Tuesday, February 21, 2017

Time Management Tuesday: Temporal Landmarks. That's A Thing.

I've written here a number of times about the significance of beginnings and endings of units of time. Last September, I wrote about September becoming the new January for people making changes in their lives. Turns out, there's a term for these kinds of moments. Temporal landmarks. And there's research to describe it.

Hengchen Dai, Katherine L. Milkman, Jason Riis in their paper, The Fresh Start Effect: Temporal Landmarks Motivate Aspirational Behavior (No, I didn't read the whole thing.) describe temporal landmarks as "distinct events that “stand in marked contrast to the seemingly unending stream of trivial and ordinary occurrences that happen to us every day.” I found that a little vague. They also talk about something more specific-- "special occasions and calendar events (e.g., a birthday, a holiday, the beginning of a new week/month), which demarcate the passage of time and create numerous “fresh start” opportunities at the beginning of new cycles." That's better. I'm thinking January and September fall under "beginning of new cycles." 

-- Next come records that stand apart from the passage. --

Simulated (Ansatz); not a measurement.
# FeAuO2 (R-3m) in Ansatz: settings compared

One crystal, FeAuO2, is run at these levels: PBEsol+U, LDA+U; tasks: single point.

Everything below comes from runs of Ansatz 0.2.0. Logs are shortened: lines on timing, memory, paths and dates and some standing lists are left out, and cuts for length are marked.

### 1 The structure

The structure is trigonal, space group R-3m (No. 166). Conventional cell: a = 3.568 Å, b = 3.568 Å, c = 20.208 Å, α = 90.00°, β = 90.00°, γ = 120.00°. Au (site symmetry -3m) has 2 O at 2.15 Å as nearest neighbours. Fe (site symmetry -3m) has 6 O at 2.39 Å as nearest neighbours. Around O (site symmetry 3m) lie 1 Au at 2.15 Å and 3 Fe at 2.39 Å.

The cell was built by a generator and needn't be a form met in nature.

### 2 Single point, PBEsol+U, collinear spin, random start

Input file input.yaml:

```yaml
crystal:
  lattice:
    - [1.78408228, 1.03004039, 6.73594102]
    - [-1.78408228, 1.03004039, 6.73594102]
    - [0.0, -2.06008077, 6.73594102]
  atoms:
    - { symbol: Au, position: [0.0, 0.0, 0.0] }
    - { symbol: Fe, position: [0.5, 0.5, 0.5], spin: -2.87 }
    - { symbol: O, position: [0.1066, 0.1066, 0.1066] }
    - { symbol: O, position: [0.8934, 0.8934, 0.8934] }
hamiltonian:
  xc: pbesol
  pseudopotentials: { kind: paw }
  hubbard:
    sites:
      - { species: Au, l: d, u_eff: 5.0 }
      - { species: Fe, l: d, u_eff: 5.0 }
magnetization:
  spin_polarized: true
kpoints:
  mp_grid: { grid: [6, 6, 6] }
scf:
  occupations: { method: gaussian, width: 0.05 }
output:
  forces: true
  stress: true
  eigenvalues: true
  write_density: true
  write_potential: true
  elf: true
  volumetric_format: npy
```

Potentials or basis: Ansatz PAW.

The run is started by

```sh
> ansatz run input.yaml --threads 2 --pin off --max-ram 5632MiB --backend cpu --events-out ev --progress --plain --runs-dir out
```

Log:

In their study, Dai, Milkman, and Riis found what they call a fresh start effect whereby people were more likely to  engage in improving behaviors following temporal landmarks, such as the initiation of new calendar cycles (e.g., the start of a new week, month, year, or academic semester), holidays, and birthdays. One of the reasons this could happen: the temporal landmarks may create discontinuities in perception of time that make people feel disconnected from their "past imperfections." I had problems staying on task before, but I'll do better after school starts, after school gets out, after vacation, after my birthday, after your birthday, after winter's over.

Using Temporal Landmarks 


The research team suggests that individuals can not only take advantage of their fresh start feelings at naturally occurring temporal landmarks like holidays, but they may also be able to create fresh starts themselves by creating their own temporal landmarks. For writers, those might be retreats, starting new projects, or vacation writing.

Or it could be a "created" writing event like National Novel Writing Month. In fact, I learned about temporal landmarks in an article on NaNoWriMo in the November/December 2016 Writer's Digest, How a Month of NaNoWriMo Can Lead to a Lifetime of Better Writing.